The Bible encourages God’s people to fast. Moses fasted on Mount Sinai. The Israelites were called to return to God “ ‘with fasting and weeping and mourning’ ” (Joel 2:12).* Daniel, seeking divine instruction, abstained from “choice food” for three weeks (Dan. 10:3). The believers at Antioch fasted and prayed before sending Paul and Barnabas on the mission to the Gentiles (Acts 13:2, 3). And most important of all, Jesus fasted for 40 days at the commencement of His ministry (Matt. 4:1–11).
However, Jesus warned against the wrong sort of fast. “ ‘When you fast,’ ” He said, “ ‘do not look somber as the hypocrites do, for they disfigure their faces to show men they are fasting’ ”Matt. 6:16). This fasting strives to impress others.
Another misguided fast is one designed to impress God. He already accepts us because of Jesus, not because of anything we do. Fasting is about ourselves, not God; it is a spiritual discipline that helps us to focus on God.
True fasting comes from the heart. It involves the secret place of communion with God; it is totally devoid of outward show. It cannot be divorced from life, hoping that fasting will cover up for our quarreling and neglect of others (see Isa. 58:3–5).

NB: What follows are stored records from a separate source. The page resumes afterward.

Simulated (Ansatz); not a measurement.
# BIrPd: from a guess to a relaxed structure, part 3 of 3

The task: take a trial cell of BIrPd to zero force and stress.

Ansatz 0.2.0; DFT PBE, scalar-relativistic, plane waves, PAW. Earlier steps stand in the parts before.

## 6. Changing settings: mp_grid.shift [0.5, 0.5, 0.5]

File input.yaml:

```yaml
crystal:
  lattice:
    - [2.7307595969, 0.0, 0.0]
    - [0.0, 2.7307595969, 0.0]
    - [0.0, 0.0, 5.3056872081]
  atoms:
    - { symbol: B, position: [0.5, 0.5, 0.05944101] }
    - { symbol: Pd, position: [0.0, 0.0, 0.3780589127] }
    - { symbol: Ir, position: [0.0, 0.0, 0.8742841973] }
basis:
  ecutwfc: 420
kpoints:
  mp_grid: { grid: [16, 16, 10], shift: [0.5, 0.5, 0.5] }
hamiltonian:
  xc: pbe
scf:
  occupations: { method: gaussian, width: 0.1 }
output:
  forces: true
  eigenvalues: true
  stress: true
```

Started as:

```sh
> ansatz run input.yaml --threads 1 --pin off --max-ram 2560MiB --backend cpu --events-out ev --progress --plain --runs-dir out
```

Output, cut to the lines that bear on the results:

God has told us plainly the sort of fast He chooses: “ ‘to loose the chains of injustice . . . to set the oppressed free. . . . To share your food with the hungry, to provide the poor wanderer with shelter—when you see the naked, to clothe him’ ” (Isa. 58:6, 7).
So let us fast as God has instructed: sincerely, joyfully, secretly, and accompanied by ministry to others.
William G. Johnsson, PhD, is Retired Editor of Adventist Review and Adventist World, Silver Spring, Maryland, United States.
* Unless otherwise noted, all Scripture quotations are from the New International Version.